Make the partpopq LRU sloppy to reduce contention
ClosedPublic
Actions

Authored by jeff on Jun 23 2018, 8:54 AM.

Details

Reviewers

alc
kib
markj

Summary

This gives something like an 8x speedup in a pagefault test that is single threaded by the vm_reserv_domain_lock.

The idea is to only update the partpopq list when it is required or when PARTPOPSLOP ticks have expired since the last update for this reservation This has the effect of making the lru roughly sorted.

I don't feel strongly about the right tick count, I just wanted to spread the lock acquires somewhat so every cpu didn't immediately contend as the tick updated.

Test Plan

stress, will-it-scale.

Diff Detail

Repository

rS FreeBSD src repository - subversion

Lint

Lint Skipped

Unit

Tests Skipped

Event Timeline

jeff created this revision.Jun 23 2018, 8:54 AM

Herald added a subscriber: imp. · View Herald TranscriptJun 23 2018, 8:54 AM

How much random becomes the order of the partpopq ? Is there any way to evaluate it ?

I mean, a tick is a lot, so instead of only doing it at tick, deletegate the limited (?) sorting of the rvq_partpop queues by lasttick to a daemon.

In D15977#338275, @kib wrote:

How much random becomes the order of the partpopq ? Is there any way to evaluate it ?

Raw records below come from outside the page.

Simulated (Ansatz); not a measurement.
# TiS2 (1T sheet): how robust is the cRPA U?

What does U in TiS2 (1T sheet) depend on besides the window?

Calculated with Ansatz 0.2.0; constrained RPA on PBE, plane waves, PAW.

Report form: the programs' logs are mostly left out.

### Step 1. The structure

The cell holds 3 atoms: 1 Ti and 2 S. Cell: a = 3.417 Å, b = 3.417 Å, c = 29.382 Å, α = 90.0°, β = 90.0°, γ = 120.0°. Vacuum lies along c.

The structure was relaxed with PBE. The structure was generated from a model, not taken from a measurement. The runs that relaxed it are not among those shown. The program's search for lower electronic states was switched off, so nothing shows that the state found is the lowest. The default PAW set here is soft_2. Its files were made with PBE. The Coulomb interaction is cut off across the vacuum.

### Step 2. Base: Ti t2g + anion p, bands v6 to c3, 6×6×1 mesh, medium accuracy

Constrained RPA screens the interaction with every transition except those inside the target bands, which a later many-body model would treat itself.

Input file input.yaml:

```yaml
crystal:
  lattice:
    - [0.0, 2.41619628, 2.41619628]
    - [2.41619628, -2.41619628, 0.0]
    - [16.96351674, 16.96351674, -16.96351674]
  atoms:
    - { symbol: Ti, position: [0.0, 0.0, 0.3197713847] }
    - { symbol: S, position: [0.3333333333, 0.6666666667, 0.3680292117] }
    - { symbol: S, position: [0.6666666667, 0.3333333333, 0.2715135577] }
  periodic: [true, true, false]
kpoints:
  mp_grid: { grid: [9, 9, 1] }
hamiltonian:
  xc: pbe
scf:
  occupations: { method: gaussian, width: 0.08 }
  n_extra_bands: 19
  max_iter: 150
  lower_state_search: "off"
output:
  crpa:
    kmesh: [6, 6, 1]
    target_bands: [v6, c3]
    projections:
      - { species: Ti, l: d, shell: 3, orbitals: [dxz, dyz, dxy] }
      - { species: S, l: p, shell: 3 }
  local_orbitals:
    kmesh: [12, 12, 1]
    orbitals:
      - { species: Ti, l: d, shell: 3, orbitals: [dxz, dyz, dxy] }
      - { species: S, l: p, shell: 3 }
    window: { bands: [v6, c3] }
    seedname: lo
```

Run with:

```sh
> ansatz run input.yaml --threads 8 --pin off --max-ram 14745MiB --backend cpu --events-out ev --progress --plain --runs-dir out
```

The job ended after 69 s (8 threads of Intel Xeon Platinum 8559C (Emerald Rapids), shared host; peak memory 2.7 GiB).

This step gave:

I mean, a tick is a lot, so instead of only doing it at tick, deletegate the limited (?) sorting of the rvq_partpop queues by lasttick to a daemon.

When I spoke with Alan he was not concerned by it. The time differences larger than a tick will be sorted. So you only have the subtick sorting to worry about. Originally I had thought about using two lists and periodically appending one to the other. I think any sorting overhead is going to require too long a lock hold time to be realistic. And you'd need to use a faster time counter than tick which begins to get expensive. We get acceptable perf with 1 tick slop, but better with 3 and it feels more future proof.

The other thing to consider is how accurate it needs to be and already is. Which thread was scheduled in the last tick is just as arbitrary as this LRU. You just want to replace something that hasn't been used in a long time. I would guess we're more often looking at things that haven't been touched in seconds or at least hundreds of milliseconds than within a few ticks. I can measure that but it will of course be grossly dependent on the workload and amount of memory.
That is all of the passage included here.